The need to consider the EIA process in relation to project management and follow-on is another topic on the EIA agenda. Follow-on monitoring to document experienced impacts, as well as auditing, was mentioned earlier. Monitoring and auditing can be used for project management decisions to minimize detrimental impacts (Canter 1993b).

Market-based approaches in environmental management include topics such as the use of mitigation banking for wetland losses and the application of emissions trading relative to both air pollutant and water pollutant emissions. The economic evaluation of potential environmental impacts is also of interest. This topic should receive more attention in the coming years, and soon such economic analyses may possibly be included with traditional cost-benefit analyses in project planning and decision making.

A number of new tools and techniques can be effectively used within the EIA process. The GIS represents an emerging technology that can facilitate resource identification and evaluation. GIS technology is already being used in larger scale projects.

Expert systems also represent an emerging tool which could find applicability within the EIA process. To date, most expert systems developed in environmental engineering focus on hazardous waste management and groundwater pollution evaluation, along with pollution control facilities. The development of expert systems for use in the EIA process is needed.

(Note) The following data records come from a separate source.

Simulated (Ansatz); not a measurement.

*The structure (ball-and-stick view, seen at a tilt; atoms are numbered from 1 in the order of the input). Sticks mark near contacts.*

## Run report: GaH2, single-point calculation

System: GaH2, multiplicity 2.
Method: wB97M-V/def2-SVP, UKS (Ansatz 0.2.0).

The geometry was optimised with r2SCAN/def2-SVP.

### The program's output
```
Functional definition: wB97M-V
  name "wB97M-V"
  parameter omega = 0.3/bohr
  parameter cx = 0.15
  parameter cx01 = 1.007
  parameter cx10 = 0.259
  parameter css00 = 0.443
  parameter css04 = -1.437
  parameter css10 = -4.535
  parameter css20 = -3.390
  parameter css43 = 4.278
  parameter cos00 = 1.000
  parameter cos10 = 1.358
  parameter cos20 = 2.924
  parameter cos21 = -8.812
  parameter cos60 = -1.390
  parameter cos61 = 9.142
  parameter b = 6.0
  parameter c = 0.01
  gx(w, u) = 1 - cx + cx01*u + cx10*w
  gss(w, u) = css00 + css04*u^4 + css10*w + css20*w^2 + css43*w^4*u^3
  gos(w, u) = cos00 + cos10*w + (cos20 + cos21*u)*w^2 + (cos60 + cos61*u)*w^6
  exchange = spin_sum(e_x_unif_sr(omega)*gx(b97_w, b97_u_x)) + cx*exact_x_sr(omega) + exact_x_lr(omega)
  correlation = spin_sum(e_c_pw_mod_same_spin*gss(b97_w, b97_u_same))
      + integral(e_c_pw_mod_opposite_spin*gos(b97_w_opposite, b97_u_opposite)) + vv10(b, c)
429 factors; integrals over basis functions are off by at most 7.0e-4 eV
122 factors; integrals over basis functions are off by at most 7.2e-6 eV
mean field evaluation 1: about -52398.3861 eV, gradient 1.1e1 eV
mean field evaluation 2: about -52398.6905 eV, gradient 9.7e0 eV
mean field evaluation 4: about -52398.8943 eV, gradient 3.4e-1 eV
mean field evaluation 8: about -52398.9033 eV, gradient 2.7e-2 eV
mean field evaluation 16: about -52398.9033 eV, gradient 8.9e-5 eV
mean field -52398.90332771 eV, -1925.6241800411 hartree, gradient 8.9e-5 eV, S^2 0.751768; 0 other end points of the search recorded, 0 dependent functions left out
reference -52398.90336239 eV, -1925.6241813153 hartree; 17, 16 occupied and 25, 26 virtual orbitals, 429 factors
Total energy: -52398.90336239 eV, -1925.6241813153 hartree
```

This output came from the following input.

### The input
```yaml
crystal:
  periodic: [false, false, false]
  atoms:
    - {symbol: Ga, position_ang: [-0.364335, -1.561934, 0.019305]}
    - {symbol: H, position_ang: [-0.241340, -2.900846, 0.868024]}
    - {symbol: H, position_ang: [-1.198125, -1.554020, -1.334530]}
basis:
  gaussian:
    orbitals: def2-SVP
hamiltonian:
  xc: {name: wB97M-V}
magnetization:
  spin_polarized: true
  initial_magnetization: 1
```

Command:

Public participation in the EIA process often leads to conflict. Several techniques are being developed in environmental mediation which have potential applicability in the EIA process. Examples include alternative dispute resolution and environmental dispute resolution techniques. A key feature of these techniques is the incorporation of a third-party intervener. The intervener negotiates between the project proponent and those interests who have raised opposition to the project on environmental grounds.

As increased information becomes available on environmental systems and processes, the associated development of mathematical models can be used for project impact quantification and evaluation. Such modeling is anticipated to increase, particularly for major projects that may have significant environmental impact issues.

In summary, the EIA process represents a young field within environmental engineering, while at the same time signs that it is a maturing field of practice are evident. Although many policy and social implications are associ ated with the EIA process, the process is fundamentally a technical or scientific process. Accordingly, the application of scientific approaches is fundamental to the effective implementation of this process in project planning and decision making.